Subpoena demands ROC documents from Indianapolis attorneys, officials
A special investigating committee looking into a lopsided lease deal for the troubled Regional Operations Center is taking legal action against the city.
The Committee voted 6-4 to issue a subpoena demanding city attorneys and public safety officials turn over 30 documents. The move comes after two failed attempts to issue subpoenas.
The measure passed Monday night after the committee added Frank Mascari, another Democrat, to the ROC investigating committee.
No legal action was taken against the owner of the property Alex Carroll. On Monday, Carroll turned over personal loan documents from the deal.
The city will have two weeks to turn over the records.
The ROC was evacuated in September of last year because of safety concerns. It was supposed to reopen at the end of the month, but because of delays getting permits, the Public Safety Director now says IMPD will move back in by the Indy 500 race weekend in May.

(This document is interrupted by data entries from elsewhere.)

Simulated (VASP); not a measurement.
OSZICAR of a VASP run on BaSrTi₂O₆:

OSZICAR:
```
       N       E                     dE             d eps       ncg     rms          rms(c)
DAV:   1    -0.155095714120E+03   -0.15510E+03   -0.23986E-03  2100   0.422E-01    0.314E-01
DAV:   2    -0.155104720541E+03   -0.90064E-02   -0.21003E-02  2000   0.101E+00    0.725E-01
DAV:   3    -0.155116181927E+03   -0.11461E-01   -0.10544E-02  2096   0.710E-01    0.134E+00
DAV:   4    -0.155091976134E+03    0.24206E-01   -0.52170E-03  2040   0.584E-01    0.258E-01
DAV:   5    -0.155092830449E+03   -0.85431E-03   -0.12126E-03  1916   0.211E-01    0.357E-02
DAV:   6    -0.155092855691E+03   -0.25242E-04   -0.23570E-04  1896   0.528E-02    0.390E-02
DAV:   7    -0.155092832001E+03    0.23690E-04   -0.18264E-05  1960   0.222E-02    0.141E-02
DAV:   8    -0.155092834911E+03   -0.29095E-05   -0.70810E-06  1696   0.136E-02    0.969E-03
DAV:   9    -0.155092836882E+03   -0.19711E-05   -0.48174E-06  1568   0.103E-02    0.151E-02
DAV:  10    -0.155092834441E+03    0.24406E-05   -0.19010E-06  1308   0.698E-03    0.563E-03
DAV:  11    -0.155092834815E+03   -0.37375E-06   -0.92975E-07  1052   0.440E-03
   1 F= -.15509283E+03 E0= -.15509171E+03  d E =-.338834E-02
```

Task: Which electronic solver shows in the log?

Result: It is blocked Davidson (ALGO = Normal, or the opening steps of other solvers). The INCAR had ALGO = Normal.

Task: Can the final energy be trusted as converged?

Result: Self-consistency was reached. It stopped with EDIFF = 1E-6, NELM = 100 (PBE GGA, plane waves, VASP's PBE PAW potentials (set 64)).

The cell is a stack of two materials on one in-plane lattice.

Work at the ROC has once again hit a snag, despite a fix-it plan approved in December.
"We are just simply waiting for the city to finish that permitting process and then we're ready to rock and roll and get the work done," said David Brooks, an attorney for 401 Public Safety.
Brooks says the company is handing over 20 records with more than 600 pages, including Alex Carroll's confidential financial papers.
"All the things that would just be financial business of a landlord," Brooks said.
Included in the handover is what Carroll got paid up front and, more importantly, where the money came from. The issue first surfaced last September during a sit down interview with 13 Investigates.
"You get paid your fee up front, so we've been paid," said Carroll. "We were paid a nominal fee up front to allow them to lease the place to what amounted to $9 a square foot."
13 Investigates Reporter Sandra Chapman pressed Carroll for more information.
"Can you tell us what..." she started to ask about the payment.
"No, ma'am, I'm not able to tell that. It was signed up in confidential agreements, as well," Carroll said.
Now, Carroll and his attorneys are revealing what they previously wanted secret: a $9.6 million loan Carroll obtained using the city's low bond rating.
Off the top, $1.4 million was used to pay 401 Public Safety's existing mortgage on the ROC property. Another $5.6 million was put into a construction escrow account for labor and materials and $1.5 million went to cover financing costs and surveys. What was left was pocketed by 401 Public Safety as a base lease price payment of $1.1 million.
"He got that money, (it did) not come from the city, it was part of the loan proceeds and he ended up paying almost all of it out in tenant improvements," Brooks said.
It's been five months since Public Safety Director Troy Riggs ordered everyone out of the building because of fire safety concerns. Many of those concerns were in the lower level.
Today, Carroll says no one was ever to occupy the basement, but says IMPD began using the area for storage when officers moved in.
401 Public Safety says it's ready to make the safety upgrades, but with no permits and months of delays, it appears plans to move IMPD back in by the end of the month are in jeopardy
Records show 401 Public Safety is making a profit. The company is due to get $800 a month from each lease payment over the next 10 years. That figure jumps to $7,000 a month during the final 15 years of the loan.